Class Activity 5

# Load the required libraries
library(tidyverse)
library(ggplot2)
library(ggthemes)

Problem 1: Changing color and shape scales

In this problem, you will learn about the effects of changing colors, scales, and shapes in ggplot2 for both gradient and discrete color choices. You will be given a series of questions and examples to enhance your understanding. Consider the following scatter plot

# Generate sample data
set.seed(42)
data <- data.frame(
  Category = factor(sample(1:3, 50, replace = TRUE), labels = c("A", "B", "C")),
  X = 10 ^ rnorm(50, mean = 2, sd = 1),
  Y = rnorm(50, mean = 0, sd = 1)
)

p <- ggplot(data, aes(x = X, y = Y, color = Category)) +
  geom_point(size = 3)

p

  1. Modify the scatter plot to use custom colors for each category using scale_color_manual(). What is the effect of changing the colors on the plot’s readability?
Click for answer

Answer: Changing colors using scale_color_manual() allows for better distinction between categories and enhances the plot’s readability.
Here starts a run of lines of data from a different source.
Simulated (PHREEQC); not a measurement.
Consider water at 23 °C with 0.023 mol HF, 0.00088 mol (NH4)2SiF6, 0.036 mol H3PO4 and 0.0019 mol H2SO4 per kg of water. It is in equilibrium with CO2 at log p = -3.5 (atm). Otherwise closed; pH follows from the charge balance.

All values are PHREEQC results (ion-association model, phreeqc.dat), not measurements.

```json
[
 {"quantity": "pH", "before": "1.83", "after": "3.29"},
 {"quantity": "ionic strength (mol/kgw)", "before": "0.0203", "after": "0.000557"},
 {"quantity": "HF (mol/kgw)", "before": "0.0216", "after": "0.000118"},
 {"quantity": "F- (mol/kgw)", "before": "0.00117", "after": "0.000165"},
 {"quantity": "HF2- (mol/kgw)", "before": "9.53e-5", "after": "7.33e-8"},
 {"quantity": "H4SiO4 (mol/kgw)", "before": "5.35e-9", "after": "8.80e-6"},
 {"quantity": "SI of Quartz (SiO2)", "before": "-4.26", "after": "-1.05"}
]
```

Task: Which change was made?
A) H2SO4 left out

p <- ggplot(data, aes(x = X, y = Y, color = Category)) +
  geom_point(size = 3) +
  scale_color_manual(values = c("red", "blue", "green"))
p

  1. Modify the scatter plot to use custom shapes for each category using scale_shape_manual(). What is the effect of changing the shapes on the plot’s readability?
Click for answer

Answer: Changing the shapes using scale_shape_manual() helps to distinguish between categories and improves the plot’s readability

p <- ggplot(data, aes(x = X, y = Y, shape = Category,  color = Category)) +
  geom_point(size = 3) +
  scale_shape_manual(values = c("A" = 16, "B" = 17, "C" = 18)) +
  scale_color_manual(values = c("A" = "red", "B" = "blue", "C" = "green"))

p

  1. Try modifying the plot by combining color, shape, and theme customizations. Additionally, try using geom_smooth() to add trend lines for each category. Pay attention to how each element affects the overall readability and interpretability of the plot.
Click for answer

Answer:

p <- ggplot(data, aes(x = X, y = Y)) +
  geom_point(aes(color = Category, shape = Category), size = 3) +  
  geom_smooth(aes(group = Category, color = Category), method = "lm", se = FALSE) + 
  scale_shape_manual(values = c("A" = 19, "B" = 8, "C" = 24)) + 
  scale_color_brewer(palette = "Dark2") + 
  ggthemes::theme_tufte() + 
  labs(title = "Separate Trend Lines for Each Category")

p

Problem 2: Chloropeth map

In today’s class we created cloropleth maps of states in the US based on ACS data.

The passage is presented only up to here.